FBI chief Kash Patel has sent FBI employees scrambling to probe a 20th-century mystery—this time over Jimmy Hoffa.
Keystone Kash ordered bureau staff to “immediately” search their workstations and digital archives for any material related to the disappearance of the former Teamsters boss, according to CNN.
The directive landed nearly a month into the federal government shutdown and is the latest in a series of odd internal orders demanding agents dig up records connected to decades-old mysteries.
It follows a Fox Nation segment in July that featured Hoffa’s son, James P. Hoffa, calling on President Donald Trump to release all FBI files tied to his father’s case.

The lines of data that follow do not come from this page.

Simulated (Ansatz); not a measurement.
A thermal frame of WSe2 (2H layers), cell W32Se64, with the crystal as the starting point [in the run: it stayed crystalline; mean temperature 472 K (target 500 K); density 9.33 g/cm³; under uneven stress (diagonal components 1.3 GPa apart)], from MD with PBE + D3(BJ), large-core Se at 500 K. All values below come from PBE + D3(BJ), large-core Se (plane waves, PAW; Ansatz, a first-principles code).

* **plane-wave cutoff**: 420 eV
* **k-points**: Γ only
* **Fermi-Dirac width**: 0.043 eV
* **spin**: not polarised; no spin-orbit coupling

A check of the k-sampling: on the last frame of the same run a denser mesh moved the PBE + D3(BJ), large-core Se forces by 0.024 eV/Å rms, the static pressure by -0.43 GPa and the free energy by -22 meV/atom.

“Let’s find out what really happened,” Hoffa said in an interview for the final two episodes of Fox Nation’s Riddle: The Search for James R. Hoffa with Eric Shawn. “President Trump, release the files. I don’t know what’s in those files... the American public, the Teamsters Union, our family deserve it, and I think you’ll do it.”
Two law enforcement sources told CNN that the Hoffa hunt has since been revived.
Hoffa’s name has haunted American true-crime history since July 30, 1975, when he vanished outside a Michigan restaurant. Once one of the most powerful labor leaders in the country, Hoffa was forced from the Teamsters after serving time for jury tampering and fraud in 1971.

In 1967, he was convicted of jury tampering, attempted bribery, and mail fraud after a years-long federal pursuit that exposed how deeply mob money had seeped into the union.
Prosecutors said Hoffa tried to buy off a juror during an earlier trial for taking illegal payments from trucking companies, and used union pension funds like his personal piggybank—funneling millions into shady loans that doubled as mob investments. The verdict sent the country’s most feared labor leader to federal prison in 1967.
His 13-year sentence was commuted by President Richard Nixon in 1971 on the condition that he steer clear of union activity until 1980. He ignored that, trying to claw back power from rivals with deep mob ties—and disappeared before he could succeed.
Over the decades, the FBI has chased Hoffa’s ghost through New Jersey marshes, Michigan fields, and suburban driveways, never finding a trace.

Hoffa was declared legally dead in 1982. He was immortalized in Martin Scorsese’s 2019 film The Irishman, in which he was portrayed by Al Pacino.
Theories about Hoffa’s demise have run wild, including that he was buried under Giants Stadium, dissolved in acid, or entombed beneath Detroit. The case remains one of the most famous unsolved disappearances in U.S. history.
Patel’s Hoffa directive fits a pattern inside the bureau. Earlier this month, CNN reported that FBI employees were told to perform a similar search for files tied to the disappearance of aviator Amelia Earhart. In that case, too, the hunt followed a wave of renewed media attention and speculation.

Since the start of the Trump administration, FBI agents have repeatedly been pulled from standard assignments—counterintelligence, violent crime, and immigration enforcement—to handle politically charged priorities. The current Hoffa order adds to that list, alongside past requests involving the release of documents connected to the assassinations of President John F. Kennedy, Attorney General Robert F. Kennedy, and the Rev. Martin Luther King Jr.
The Daily Beast contacted the FBI for comment. An automated response stated that the agency’s “operations are directed toward national security, violations of federal law, and essential public safety functions” due to the ongoing government shutdown.